Peter Kent Conservative Thornhill, ON

Thank you.

4:20 p.m.

Conservative

The Chair Conservative Bob Zimmer

Thank you, Mr. Kent.

Next up for seven minutes is Mr. Angus.

4:20 p.m.

NDP

Charlie Angus NDP Timmins—James Bay, ON

Thank you, Mr. Chair.

Well, I have my government phone here and I get messages all the time telling me that I have to do such-and-such function right away, and I try to do the function and then it says that I'm not allowed to do it, because it won't recognize my phone.

That's all interesting, but it's not what our committee is here to discuss. We are the privacy, ethics and accountability committee; we're not the government operations committee. There are many cool things and many neat things we could do. We could try saying that we're doing better government services, and if we believe that we can turn it all around, I think that's great. But our committee's job is to protect citizen rights, end of story.

I am a little concerned, Mr. Eaves. Maybe I heard wrong. Were you quoting Nora Young when you talked about citizens having to be data activists and governments having to challenge privacy rights? What was that quotation?

4:20 p.m.

Lecturer in Public Policy, Digital HKS, Harvard Kennedy School, As an Individual

David Eaves

I don't think that was me, sir.

4:20 p.m.

NDP

Charlie Angus NDP Timmins—James Bay, ON

I'm sorry.

Mr. Roy.

4:20 p.m.

Professor, School of Public Administration, Dalhousie University, As an Individual

Dr. Jeffrey Roy

That was me.

The quote itself was limited to the “data activists” part. It wasn't suggesting that citizens need to challenge governments, just to be clear on that.

4:20 p.m.

NDP

Charlie Angus NDP Timmins—James Bay, ON

You said something about governments needing to challenge.

4:20 p.m.

Professor, School of Public Administration, Dalhousie University, As an Individual

Dr. Jeffrey Roy

I was pointing out that sometimes governments need to restrict privacy rights for a variety of reasons or think about limits to privacy rights, whether for service improvements or service integration in terms of information sharing, or for a whole host of security reasons when information is shared for a variety of reasons in terms of focusing on public safety and things of that sort.

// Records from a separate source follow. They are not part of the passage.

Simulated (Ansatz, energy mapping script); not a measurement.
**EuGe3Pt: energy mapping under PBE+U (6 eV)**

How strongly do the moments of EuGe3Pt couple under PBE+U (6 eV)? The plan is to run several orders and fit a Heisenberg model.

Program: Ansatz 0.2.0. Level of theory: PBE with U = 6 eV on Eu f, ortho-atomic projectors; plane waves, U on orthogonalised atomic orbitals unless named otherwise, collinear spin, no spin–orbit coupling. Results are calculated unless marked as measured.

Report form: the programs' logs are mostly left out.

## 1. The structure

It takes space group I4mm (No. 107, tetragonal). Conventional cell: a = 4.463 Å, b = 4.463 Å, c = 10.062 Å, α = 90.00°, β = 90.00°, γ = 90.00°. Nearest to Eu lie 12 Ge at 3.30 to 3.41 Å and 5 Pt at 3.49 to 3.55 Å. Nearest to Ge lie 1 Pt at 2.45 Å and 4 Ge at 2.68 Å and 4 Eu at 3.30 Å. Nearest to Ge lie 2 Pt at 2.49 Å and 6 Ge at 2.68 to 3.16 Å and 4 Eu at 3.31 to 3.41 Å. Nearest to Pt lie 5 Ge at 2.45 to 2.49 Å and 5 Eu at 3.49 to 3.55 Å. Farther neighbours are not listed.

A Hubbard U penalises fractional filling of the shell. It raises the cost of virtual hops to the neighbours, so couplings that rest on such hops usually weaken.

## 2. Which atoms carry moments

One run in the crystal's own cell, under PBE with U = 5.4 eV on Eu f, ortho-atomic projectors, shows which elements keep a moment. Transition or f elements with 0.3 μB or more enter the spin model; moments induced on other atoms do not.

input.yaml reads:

I wasn't suggesting that governments don't respect privacy rights. I'm just suggesting that privacy is one consideration that governments need to balance with other considerations. Nora Young's point was more that citizens need to have a certain sense of responsibility for their own data ownership and to be thinking about what transpires with their data and doing their best to try to understand it.

4:20 p.m.

NDP

Charlie Angus NDP Timmins—James Bay, ON

Okay, thank you.

Mr. Eaves, I was very interested in your saying that you were more concerned about what your own government will do with your information. We are told all the time that people get information only for good reasons. Police go to get information from telcoms only because it's important, but they do it time and time again without a warrant, which undermines basic principles of the judiciary.

In Canada, time and time again, we have issues of private information that has been gathered. How do we secure the rights of citizens, maybe from the security state, or maybe from people who think that someone may be a terrorist or that someone is just problematic? They have the capacity to access all that data without any protections.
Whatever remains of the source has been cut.